A deep, end-to-end blueprint for building a production-grade distributed key-value store. We cover the API surface, storage engine internals (LSM trees vs B+ trees), write and read paths, partitioning via consistent hashing, replication models, consistency trade-offs, conflict resolution, and how real systems like DynamoDB, Cassandra, and etcd put it all together.
A deep, end-to-end blueprint for building a production-grade distributed key-value store. We cover the API surface, storage engine internals (LSM trees vs B+ trees), write and read paths, partitioning via consistent hashing, replication models, consistency trade-offs, conflict resolution, and how real systems like DynamoDB, Cassandra, and etcd put it all together.
Lesson outline
A key-value store exposes three fundamental operations: put(key, value) to insert or update, get(key) to retrieve, and delete(key) to remove. Some systems add conditional variants such as compare-and-swap (CAS) for optimistic concurrency, or TTL-based expiration for cache workloads.
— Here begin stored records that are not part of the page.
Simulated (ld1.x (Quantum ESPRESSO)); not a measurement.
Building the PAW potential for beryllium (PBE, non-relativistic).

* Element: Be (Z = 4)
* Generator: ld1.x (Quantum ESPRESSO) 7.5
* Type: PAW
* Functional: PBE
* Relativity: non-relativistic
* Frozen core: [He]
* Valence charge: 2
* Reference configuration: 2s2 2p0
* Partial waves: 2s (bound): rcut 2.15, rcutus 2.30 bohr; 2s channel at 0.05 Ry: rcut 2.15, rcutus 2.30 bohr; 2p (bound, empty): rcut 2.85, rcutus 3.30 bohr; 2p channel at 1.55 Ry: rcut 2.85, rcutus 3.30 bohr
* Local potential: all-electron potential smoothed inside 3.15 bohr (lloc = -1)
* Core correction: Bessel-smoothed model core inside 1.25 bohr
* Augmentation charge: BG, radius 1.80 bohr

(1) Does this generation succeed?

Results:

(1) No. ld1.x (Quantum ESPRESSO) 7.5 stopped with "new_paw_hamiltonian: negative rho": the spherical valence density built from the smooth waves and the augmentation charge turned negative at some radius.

Keys are typically byte strings or UTF-8 strings with a maximum length (e.g., 256 bytes in DynamoDB, 2 KB in etcd). Values can be opaque blobs up to several megabytes. Keeping values small (under 1 MB) is critical for tail latency because large values consume network bandwidth and compaction I/O.
Extended API operations in production systems
Interview tip: Start with the API
In a system design interview, always begin by clarifying the API contract and access patterns. Asking "Do we need range queries or only point lookups?" immediately shapes your partitioning strategy and storage engine choice.
The storage engine is the heart of any key-value store. The two dominant approaches are Log-Structured Merge trees (LSM trees) and B+ trees. Each optimizes for a different axis of the read-write-space amplification triangle.
| Property | LSM Tree | B+ Tree |
|---|---|---|
| Write amplification | Moderate (10-30x due to compaction) | Low (1-2x, in-place update) |
| Read amplification | Higher (check memtable + multiple SSTable levels) | Low (single tree traversal, O(log n)) |
| Space amplification | Higher (stale versions exist until compacted) | Low (in-place updates reclaim space) |
| Write throughput | Excellent (sequential I/O only) | Good (random I/O for page splits) |
| Range scan performance | Good after compaction (sorted SSTables) | Excellent (leaf pages are linked) |
| Use cases | Cassandra, RocksDB, LevelDB, HBase | MySQL InnoDB, PostgreSQL, etcd (via boltdb) |
LSM trees convert all writes into sequential appends, which is ideal for SSDs and spinning disks alike. The trade-off is that reads may need to consult multiple levels, and background compaction consumes I/O bandwidth. B+ trees provide predictable read latency but generate random I/O on writes due to page splits and in-place updates.
The amplification triangle
You cannot minimize read amplification, write amplification, and space amplification simultaneously. LSM trees favor write throughput at the cost of read and space amplification. B+ trees favor read performance at the cost of write amplification. This is a fundamental storage engine trade-off known as the RUM conjecture.
graph TD A[Client Write] --> B[Write-Ahead Log] B --> C[Memtable - in memory, sorted] C -->|Memtable full| D[Flush to SSTable Level 0] D --> E[Level 0 SSTables] E -->|Size threshold| F[Compaction to Level 1] F --> G[Level 1 SSTables - sorted, non-overlapping] G -->|Size threshold| H[Compaction to Level 2] H --> I[Level 2 SSTables] I --> J[...Level N]
LSM tree write path: data flows from WAL to memtable to increasingly larger SSTable levels via compaction.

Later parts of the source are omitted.